A new way to reach your destination with Navigator 2.0

A case study on S3 Passenger’s Navigation component, establishing a crucial foundation for our customers.
Navigation is a core function of S3 Passenger, essential for our customers. Accurate navigation across the carrier network is crucial. A journey will always have an origin and destination. With S3 Navigator, users can simply ask, “How can I get from A to B?” and the system will evaluate all timetables and configurations to offer the most efficient travel options.
Since 2023, these requests have been powered by our new S3 Navigator ‘2.0’ module. Navigator 2.0 is a core component for S3 Passenger that manages timetables and performs navigation within all configured data for the transport operator’s network and, potentially, its feeder and de-feeder services. The network can be configured manually by the operator’s timetable planning team or imported automatically via sources like the General Transit Feed Specification (GTFS) format.

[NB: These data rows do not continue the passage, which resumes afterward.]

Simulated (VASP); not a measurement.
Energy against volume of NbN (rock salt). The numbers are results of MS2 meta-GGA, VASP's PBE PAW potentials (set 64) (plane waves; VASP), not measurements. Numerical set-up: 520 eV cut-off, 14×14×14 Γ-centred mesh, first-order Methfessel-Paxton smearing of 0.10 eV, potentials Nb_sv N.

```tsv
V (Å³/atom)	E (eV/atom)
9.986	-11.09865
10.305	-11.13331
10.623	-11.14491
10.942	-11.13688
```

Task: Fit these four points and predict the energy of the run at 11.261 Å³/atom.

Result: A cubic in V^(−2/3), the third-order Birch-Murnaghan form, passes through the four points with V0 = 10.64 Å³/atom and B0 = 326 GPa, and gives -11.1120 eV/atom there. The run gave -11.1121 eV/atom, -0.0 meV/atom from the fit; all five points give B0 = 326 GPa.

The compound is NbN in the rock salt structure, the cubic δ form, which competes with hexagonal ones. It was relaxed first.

This marks a significant step forward in journey planning technology. For over a decade, the original S3 Navigator reliably served the S3 Passenger landscape. However, we found it fell short on some crucial requirements, such as:
Nationwide carriers need precise control over journey planning algorithms to make informed business decisions;
The usability of ‘back office’ pages must be high, especially in this configuration-heavy module;
The publication process must support versioning and be isolated from fare publication;
Settings validation in pre-production must be efficient;
S3 Navigator must support external import and export sources.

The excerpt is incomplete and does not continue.